Pakistan Blocks Twitter Temporarily, Nothing is Achieved – And So it Should Be

Twitter isn’t behaving itself – posting links to a “Draw Mohammed Day” competition – and Pakistan’s collective panties have been throughly bunched. Or, they’re testing a new URL filtering system. Both motives are malevolent.

If the aim was indeed preventing the spread of blasphemous images, it didn’t work. In fact, it had the opposite effect, as many more Pakistanis are now aware that “Draw Mohammed Day” exists. Whoops! (And many more are now aware that the Pakistani government has something up its sleeve when it comes to sudden, wide-spread URL bans).

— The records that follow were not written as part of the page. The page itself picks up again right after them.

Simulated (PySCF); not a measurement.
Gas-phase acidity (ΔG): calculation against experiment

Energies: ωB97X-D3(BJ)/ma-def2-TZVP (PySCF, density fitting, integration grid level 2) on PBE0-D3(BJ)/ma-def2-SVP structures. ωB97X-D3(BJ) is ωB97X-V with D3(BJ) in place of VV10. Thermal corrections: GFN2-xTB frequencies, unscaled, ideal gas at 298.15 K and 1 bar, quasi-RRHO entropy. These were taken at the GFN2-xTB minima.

I’m still sifting through the information on this one, but this is just another example of what extremist governments do when social media doesn’t do exactly what it wants: they lash out, usually in a really, really stupid way. The young and savvy of the oppressive nation collectively roll their eyes – and then, immediately, they adapt. Nothing is achieved. And that’s what’s so awesome about the Internet. Attempts to control it never really work. 

It’s easy to see why government’s find social media and the Internet so profoundly disquieting. It’s difficult as hell to control – even China hasn’t mastered the art of the information lockdown. It’s really difficult to turn off (although some have tried).

Convincing the major social networks to comply with your dictatorial whims is both complicated and not guaranteed to be successful, even if you send Mark Zuckerberg threatening letters. If you’re somewhere like Afghanistan, you can always threaten to kill the  Internet pioneers, of course – but there will be more.

There’s no books to burn, everyone’s able to post their 95 theses anywhere online whenever they want, and what’s worse, it’s really hard to tell who’s looking at what when thanks to the advent of better security software. What’s an oppressive, backwards regime to do?

The transformative power at the Internet – hell, look at the Arab Spring – is the best argument there is for the Internet being a basic human right. The Internet definitely has a lot of pornography, stupid cat videos, and Facebook circle-jerks, but it also contains the entirety of the human experience – really, it’s inseperable from us.

The Internet isn’t just a useful business tool, it’s the best agent of international freedom we have. And that has a lot of people scared.